Gay Marriage: David Cameron Rejects Call For Civil Parternships For Heterosexuals

David Cameron has rejected calls for civil partnerships to be opened up to heterosexual couples following Tuesday's historic vote in which MPs overwhelmingly backed gay marriage.

Speaking in the Commons during prime minister's questions on Wednesday, Cameron said he was "a marriage man" and to expand civil partnerships would "weaken" the institution.

Yesterday's free vote tore the Conservative Party in half, with 136 Tory MPs registering opposition, compared to just 127 - including Mr Cameron - who endorsed the proposals at second reading.

As the Commons backed the proposals by a big margin of 400 to 175, environment secretary Owen Paterson and Welsh secretary David Jones voted against, while fellow Conservative cabinet ministers Philip Hammond, the defence secretary, and attorney general Dominic Grieve stayed away.
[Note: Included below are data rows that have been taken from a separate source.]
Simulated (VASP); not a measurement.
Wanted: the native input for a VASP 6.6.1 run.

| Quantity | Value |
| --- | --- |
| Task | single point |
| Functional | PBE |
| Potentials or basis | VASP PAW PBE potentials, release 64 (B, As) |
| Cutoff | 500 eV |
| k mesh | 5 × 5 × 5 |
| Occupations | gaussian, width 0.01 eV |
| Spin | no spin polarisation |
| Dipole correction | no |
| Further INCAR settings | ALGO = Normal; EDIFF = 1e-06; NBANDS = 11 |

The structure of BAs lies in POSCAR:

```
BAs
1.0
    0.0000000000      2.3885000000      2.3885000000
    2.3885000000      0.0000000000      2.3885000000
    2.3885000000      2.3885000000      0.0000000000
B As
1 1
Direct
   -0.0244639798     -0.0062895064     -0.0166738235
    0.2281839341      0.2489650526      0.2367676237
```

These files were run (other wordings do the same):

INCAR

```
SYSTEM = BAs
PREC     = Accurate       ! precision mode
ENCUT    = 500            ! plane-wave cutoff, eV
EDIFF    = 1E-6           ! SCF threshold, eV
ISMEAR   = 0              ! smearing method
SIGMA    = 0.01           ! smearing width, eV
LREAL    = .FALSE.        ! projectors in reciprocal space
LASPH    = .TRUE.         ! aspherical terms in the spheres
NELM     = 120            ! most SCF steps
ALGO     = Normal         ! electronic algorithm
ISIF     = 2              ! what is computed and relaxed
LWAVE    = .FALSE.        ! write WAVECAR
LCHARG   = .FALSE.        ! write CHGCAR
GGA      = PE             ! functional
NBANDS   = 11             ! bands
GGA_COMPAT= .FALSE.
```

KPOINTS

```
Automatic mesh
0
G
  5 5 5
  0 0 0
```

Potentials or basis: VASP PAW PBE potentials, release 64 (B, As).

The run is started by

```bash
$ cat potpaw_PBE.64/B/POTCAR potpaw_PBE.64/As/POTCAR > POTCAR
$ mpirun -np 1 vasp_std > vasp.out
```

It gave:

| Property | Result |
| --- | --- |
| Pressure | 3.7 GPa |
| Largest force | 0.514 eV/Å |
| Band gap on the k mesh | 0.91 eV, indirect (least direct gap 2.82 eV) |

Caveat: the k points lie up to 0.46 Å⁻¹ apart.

In the wake of the vote, backbench Tory MP Christopher Chope, who voted against gay marriage, asked Cameron to look at giving heterosexual couples an equal right with homosexuals to enter civil partnerships.

Cameron rebuffed the proposal, telling Chope: "Frankly, I am a marriage man. I am a great supporter of marriage - I want to promote marriage, defend marriage, encourage marriage.

"The great thing about last night's vote is that two gay people who love each other will now be able to get married, and I think that is an important advance.

"I think we should be promoting marriage, rather than looking at any other way of weakening it."

Labour's Diane Abbott said last night's vote was a victory for equality and demonstrated that while the "arc of history" may move slowly, it "bends towards justice".

Cameron replied: "I agree very much. I think last night's vote will be seen not just as making sure there is a proper element of equality but also helping us to build a stronger and fairer society.

"I thought many of the speeches made last night were very moving, very emotional and I would pay tribute to all those people who have actually made this case, some of them for very many years, saying they want their love to count the same way that a man and a woman's love for each other counts.

"That is what we have opened now in this country and that is why I'm proud it is this government that has brought it forward."

The Labour Party has also dodged the question of whether civil partnerships should be open to heterosexual couples.

During the Commons debate yesterday, shadow equalities minister Yvette Cooper told Chope civil partnerships were a "separate issue".

"I am sure that there will be a debate on that in due course later in our consideration of the Bill, and I know that people have different views on it. I believe that the case for equal marriage is a very powerful one," she said.